This document is relevant for: Trn1

Install PyTorch Neuron (torch-neuronx)#

Table of Contents

Develop on Trn1 instance#

Note

  • Instructions in this page only apply to setting up Neuron components on Linux host running Ubuntu or Amazon Linux AMI.

  • When launching a Trn1, please adjust your primary EBS volume size to a minimum of 512GB.

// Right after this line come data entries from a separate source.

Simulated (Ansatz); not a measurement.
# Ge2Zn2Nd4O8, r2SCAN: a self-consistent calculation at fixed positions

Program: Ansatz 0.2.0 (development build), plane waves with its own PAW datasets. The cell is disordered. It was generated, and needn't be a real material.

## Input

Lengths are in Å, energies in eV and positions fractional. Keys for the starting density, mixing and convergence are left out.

# Configure Linux for Neuron repository updates
. /etc/os-release

sudo tee /etc/apt/sources.list.d/neuron.list > /dev/null <<EOF
deb https://apt.repos.neuron.amazonaws.com ${VERSION_CODENAME} main
EOF
wget -qO - https://apt.repos.neuron.amazonaws.com/GPG-PUB-KEY-AMAZON-AWS-NEURON.PUB | sudo apt-key add -

# Update OS packages
sudo apt-get update -y

# Install git
sudo apt-get install git -y


# Install OS headers
sudo apt-get install linux-headers-$(uname -r) -y

# Remove preinstalled packages and Install Neuron Driver and Runtime
sudo apt-get remove aws-neuron-dkms  -y
sudo apt-get remove aws-neuronx-dkms  -y
sudo apt-get remove aws-neuronx-oci-hook  -y
sudo apt-get remove aws-neuronx-runtime-lib -y
sudo apt-get remove aws-neuronx-collectives -y
sudo apt-get install aws-neuronx-dkms=2.* -y
sudo apt-get install aws-neuronx-oci-hook=2.* -y
sudo apt-get install aws-neuronx-runtime-lib=2.* -y
sudo apt-get install aws-neuronx-collectives=2.* -y

# Install EFA Driver(only required for multiinstance training)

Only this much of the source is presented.